Bread and Brew
by: becca quint Natural Selection, a new restaurant on Northeast Alberta Street with a focus on fruit, nuts and grains, offers tomato, corn and favas as part of a four-course, fixed-price dinner.

One of the best and most interesting new restaurants of the year is Natural Selection on Northeast Alberta Street.

With straightforward, colorful, varied dishes, chef Aaron Woo brings out the essence of seasonal ingredients like corn, strawberries, figs and melon. It's a statement that a lot of chefs are trying to make, but Woo makes it more emphatically by limiting himself in the extreme: there's no meat on the menu, and almost no dairy or wheat.

For restaurant lovers with dietary restrictions, Natural Selection is a godsend. For the rest of us, it's a worthwhile destination for a sophisticated meal that makes you feel good about what you're eating, not what you aren't.

Nothing was lacking from a frothy soup that delivered the milk-and-honey sweetness of summer corn in pure spoonfuls. A center island of parsnips, pickled shiitake and carrot added texture, and red pepper oil added a warm depth.

A photogenic strawberry and endive salad was full of unusual contrasts. Red to the core, luxurious strawberries glistened against the crisp pale green of fresh endive. Salty parmesan cheese brought out the almost imperceptible bitterness of the endive. In the background were thin slices of kohlrabi, snappy and refreshing, while buttery pine nuts gave the strawberries a faint memory of dessert.

These two dishes were first and second courses. The $35, four-course prix fixe dinner is the way to go, here. You can order a la carte, but individual dishes are rather audaciously priced, and two people ordering the prix fixe get the chance to taste everything on the menu, as well as a better deal.

A lot going on

Natural Selection is a place where you'll want to spend some time. It's dim and cozy, with a wooden floor and giant stock pots looming over the heads of the kitchen crew. They stand at a huge farmhouse table, plying graters, peelers and the chop-stick-like tongs that precisely assemble each dish.

A rear wall serves for wine storage, and bottles of liquor are kept on a vintage cart parked near the front door. Cocktails are what you would expect from an up-to-date, upscale restaurant: house inventions, fixated on bitters. The Made in Italy wisely allowed grappa to deliver the keynote, with dry vermouth and an aperitif called Cocchi Americano humming in the background. The Red Fox was interesting but overdone, with rye, Cherry Heering, Kirschwasser, mescal and Aztec chocolate bitters. The mescal added a smoky note to the fruitiness of cherries and rye, but there was really too much going on.

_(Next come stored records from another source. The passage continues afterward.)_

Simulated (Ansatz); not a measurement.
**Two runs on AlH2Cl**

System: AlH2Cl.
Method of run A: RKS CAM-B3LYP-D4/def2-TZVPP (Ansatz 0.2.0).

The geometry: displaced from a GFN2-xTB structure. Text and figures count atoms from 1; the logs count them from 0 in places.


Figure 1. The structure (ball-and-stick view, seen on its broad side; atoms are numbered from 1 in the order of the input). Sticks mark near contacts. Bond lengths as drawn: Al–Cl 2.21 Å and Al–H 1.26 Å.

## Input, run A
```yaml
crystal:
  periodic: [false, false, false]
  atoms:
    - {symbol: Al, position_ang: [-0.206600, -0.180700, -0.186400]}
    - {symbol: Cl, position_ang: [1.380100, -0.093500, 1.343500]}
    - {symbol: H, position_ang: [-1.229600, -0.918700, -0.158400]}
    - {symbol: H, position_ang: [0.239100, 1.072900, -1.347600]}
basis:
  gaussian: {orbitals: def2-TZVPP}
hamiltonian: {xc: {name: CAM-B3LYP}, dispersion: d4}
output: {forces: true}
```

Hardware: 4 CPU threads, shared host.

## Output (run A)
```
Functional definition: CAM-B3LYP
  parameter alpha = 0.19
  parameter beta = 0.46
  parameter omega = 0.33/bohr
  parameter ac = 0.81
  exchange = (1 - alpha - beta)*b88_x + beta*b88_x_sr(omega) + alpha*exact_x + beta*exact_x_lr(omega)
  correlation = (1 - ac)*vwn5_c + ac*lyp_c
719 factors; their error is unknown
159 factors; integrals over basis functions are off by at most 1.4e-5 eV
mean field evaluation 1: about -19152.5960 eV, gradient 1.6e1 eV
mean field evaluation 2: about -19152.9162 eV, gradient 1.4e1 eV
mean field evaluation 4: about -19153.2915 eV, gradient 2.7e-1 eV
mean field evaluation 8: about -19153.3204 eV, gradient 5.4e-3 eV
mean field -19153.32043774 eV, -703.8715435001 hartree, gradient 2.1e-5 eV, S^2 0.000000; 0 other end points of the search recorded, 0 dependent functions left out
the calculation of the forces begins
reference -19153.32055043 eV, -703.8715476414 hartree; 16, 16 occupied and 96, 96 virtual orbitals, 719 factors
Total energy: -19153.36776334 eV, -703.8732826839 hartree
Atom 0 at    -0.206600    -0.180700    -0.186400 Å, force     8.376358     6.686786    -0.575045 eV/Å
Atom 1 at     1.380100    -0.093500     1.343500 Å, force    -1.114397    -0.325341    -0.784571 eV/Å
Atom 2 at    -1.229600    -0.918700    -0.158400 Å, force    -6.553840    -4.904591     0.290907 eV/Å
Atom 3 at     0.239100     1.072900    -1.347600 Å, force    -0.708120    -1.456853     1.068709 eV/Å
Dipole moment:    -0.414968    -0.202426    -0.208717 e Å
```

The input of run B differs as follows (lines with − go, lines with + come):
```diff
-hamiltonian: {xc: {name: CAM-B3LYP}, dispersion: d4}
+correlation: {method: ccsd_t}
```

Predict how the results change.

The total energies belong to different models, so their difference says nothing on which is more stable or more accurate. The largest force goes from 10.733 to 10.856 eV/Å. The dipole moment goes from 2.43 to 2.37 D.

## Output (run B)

More typically, ingredients that look like simple lists on the menu come together with serendipity. Raw and cooked figs, along with goat cheese, were sweetened with chestnut honey, and served with pistachios and fennel. A spectrum of beets, from yellow to pink to purple-red, lit up a salad of greens, fava beans, basil and bright peppery radishes.

Potato hash with beans and maitake mushrooms successfully fulfilled the expectation for a savory main course. Surrounded by favas, wax beans, and almonds, the little haystack of grated potatoes was topped with green beans - the gardeny kind of green beans that you think about when you think about summer - and rested on a slice of ripe tomato.

Another entrée, called a chard purse, was a kind of Greek dolma, stuffed with quinoa and accompanied by corn, chickpeas, peppers, peas and fennel, in a broth that tied it all together. This was the dish that won over my date, who is normally inclined neither to meatlessness nor to purses.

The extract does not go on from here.